Rubik’s roots really help them to rock

By Jordyn Marcellus

After Finnish pop-metal band Lordi won the famously fickle Eurovision Song Contest, most people thought the only music coming out of the Scandinavian country was headbanging tunes. Rubik proudly show the music scene in Finland isn’t just brutally fast, guitar-shredding black metal bands.

“The majority of those bands that have broke, and gotten out of Finland as well, are metal bands,” says vocalist and multi-instrumentalist Arturri Taira from his home in Helsinki. “Metal has penetrated on every level of life in Finland. Our PM can throw the horns with his fingers and say ‘I like Lordi, I like metal.’ “

The art rockers, who have been compared to critical darlings like TV On The Radio and Animal Collective, are in the process of releasing their album Dada Bandits in North America. Loaded with weird and wonderful songs like “Goji Berries,” a spastic pop track which moves back and forth from Unicorns-esque spacey vocals to stomp-and-crash drums before finally bursting without fanfare like a child’s too-large bubble. Bandits is full of brilliantly composed tracks, truly amazing work from the Finnish unknowns.

Despite the myopic view of North American music journalists, Taira explains that Finland has a lot of great acts which only need one big break to get their music out there internationally.

“I think [Finland] has a pretty good indie scene — a pretty good underground scene as well,” he says. “It actually has stayed underground — or not as such of course — but those are not the kind of bands that fill the tabloids or get any airplay. They are very good and they gather a pretty big audience. At least in the big cities.”

Whereas places like Canada have multiple resources for independent music to get out — college radio, alternative weeklies, the CBC — it is different in smaller countries like Finland. Taira remains upbeat, saying it is the best time to make music anywhere, especially in his native country.

“We’re living in pretty exciting times, especially in consideration of what was going on 10 years ago,” he argues. “We had few metal bands. We had some indie scene, but the time wasn’t right for that.”

Yet, for Finnish bands, there’s one major issue: to make it locally, you need to sing in the native tongue. But for international success, it’s commonly accepted wisdom that it’s hard to break in English-speaking countries without English lyrics.

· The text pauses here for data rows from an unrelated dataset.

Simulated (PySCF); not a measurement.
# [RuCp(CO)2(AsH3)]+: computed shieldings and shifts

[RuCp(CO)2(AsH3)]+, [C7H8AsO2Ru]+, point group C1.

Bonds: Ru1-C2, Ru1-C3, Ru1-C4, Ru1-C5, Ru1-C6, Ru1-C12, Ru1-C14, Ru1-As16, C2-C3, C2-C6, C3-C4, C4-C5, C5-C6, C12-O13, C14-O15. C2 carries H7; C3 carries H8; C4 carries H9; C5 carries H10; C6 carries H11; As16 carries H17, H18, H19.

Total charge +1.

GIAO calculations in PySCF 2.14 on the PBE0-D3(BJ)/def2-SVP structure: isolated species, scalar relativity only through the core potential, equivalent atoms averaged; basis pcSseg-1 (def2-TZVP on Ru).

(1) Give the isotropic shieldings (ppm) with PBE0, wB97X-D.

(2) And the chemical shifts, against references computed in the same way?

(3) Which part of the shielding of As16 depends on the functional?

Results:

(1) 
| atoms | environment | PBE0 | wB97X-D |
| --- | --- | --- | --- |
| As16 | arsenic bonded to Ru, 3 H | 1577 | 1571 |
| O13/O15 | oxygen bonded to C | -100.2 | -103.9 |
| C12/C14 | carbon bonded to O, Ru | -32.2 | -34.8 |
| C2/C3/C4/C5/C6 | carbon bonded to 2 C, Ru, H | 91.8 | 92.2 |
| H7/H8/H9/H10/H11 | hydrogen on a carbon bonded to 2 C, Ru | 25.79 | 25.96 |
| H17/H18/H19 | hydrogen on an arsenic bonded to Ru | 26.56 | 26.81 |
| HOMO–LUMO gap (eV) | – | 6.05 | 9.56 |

“[Finnish songs have] been in our culture for, like, 50-60 years,” Taira explains. “It started in the ’40s and ’50s when big international hits were translated into Finnish and I think that kind of started the heritage of Finnish songs.”

This is easily explained by the country’s relative youth. Finland declared independence from the Russian Empire in 1917 and was recognized on January 4 1918, so their own culture is very important to them.

“We don’t have a long heritage,” says Taira. “We’re kind of a newcomer in our independency. We haven’t been around for even a hundred years yet. It kind of created a demanded for a strong sense of nationality and that has had a really huge part of why the most popular bands in Finland sing in Finnish.”

For Rubik, who sing in English, it’s a problem they brush off easily. Good things are happening in their home country, good things which can only lead to success in the future.  

“As I said, it’s about to change,” Taira says hopefully. “The last 10 to 15 years have become more open minded. I’m looking forward to the future — but we’ll see.”